On Feb. 18-20 violence in Kyiv escalated dramatically, with law enforcement firing at crowds of unarmed protesters, killing nearly a hundred of them.
A turning point came when on Feb. 20, the parliament, including lawmakers from Yanukovych’s Party of Regions, voted to condemn violence against the demonstrators. The next day, protesters demanded Yanukovych’s resignation.
Yanukovych soon fled Ukraine. His 140-hectare luxurious residence called Mezhyhirya just outside Kyiv was opened to the public.
On Feb. 22, the parliament removed Yanukovych from office. By then, Yanukovych’s pro-Kremlin government had collapsed.
What is the legacy of the revolution?
The EuroMaidan Revolution was a defining moment in the history of modern Ukraine, a time when the Ukrainian people made a clear conscious decision that they want their country to grow into a full-fledged democracy and become a member of the EU.
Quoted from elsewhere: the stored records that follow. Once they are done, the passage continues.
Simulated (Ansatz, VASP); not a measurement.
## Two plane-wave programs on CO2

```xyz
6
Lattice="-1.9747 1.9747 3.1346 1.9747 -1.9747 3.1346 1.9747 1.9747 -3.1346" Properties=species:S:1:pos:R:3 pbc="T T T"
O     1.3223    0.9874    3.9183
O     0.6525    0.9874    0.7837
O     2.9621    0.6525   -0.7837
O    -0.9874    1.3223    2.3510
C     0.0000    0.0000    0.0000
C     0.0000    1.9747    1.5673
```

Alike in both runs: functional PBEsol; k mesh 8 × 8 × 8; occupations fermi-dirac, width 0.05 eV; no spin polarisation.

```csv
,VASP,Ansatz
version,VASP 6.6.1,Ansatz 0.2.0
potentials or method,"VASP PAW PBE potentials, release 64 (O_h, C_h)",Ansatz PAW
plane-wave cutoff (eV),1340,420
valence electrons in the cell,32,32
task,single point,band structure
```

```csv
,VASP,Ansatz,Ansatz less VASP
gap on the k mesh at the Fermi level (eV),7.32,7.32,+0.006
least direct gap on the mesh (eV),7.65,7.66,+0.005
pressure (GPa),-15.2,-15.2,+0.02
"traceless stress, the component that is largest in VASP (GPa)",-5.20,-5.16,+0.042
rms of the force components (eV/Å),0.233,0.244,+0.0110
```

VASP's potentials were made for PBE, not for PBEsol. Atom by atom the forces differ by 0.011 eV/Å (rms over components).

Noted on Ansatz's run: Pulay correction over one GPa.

In the following years, Ukraine signed an association agreement with the EU and received a visa-free regime with the bloc. In 2022, during Russia's all-out war, in a historic turn, the EU granted Ukraine candidate status.
The uprising also laid the foundation for the development of a strong civil society in Ukraine and ignited a cultural renaissance, as Ukrainians started to explore their history and identity more deeply.
Meanwhile, after losing influence over the Ukrainian government in 2014, Moscow launched a war against Ukraine in an attempt to pull Kyiv back into its orbit.
Russia occupied Crimea in March 2014. It soon launched an attack on Ukraine’s eastern Donbas region, occupying parts of Donetsk and Luhansk oblasts.
In February 2022, Russia launched a full-scale invasion of Ukraine, bombing cities all across the country.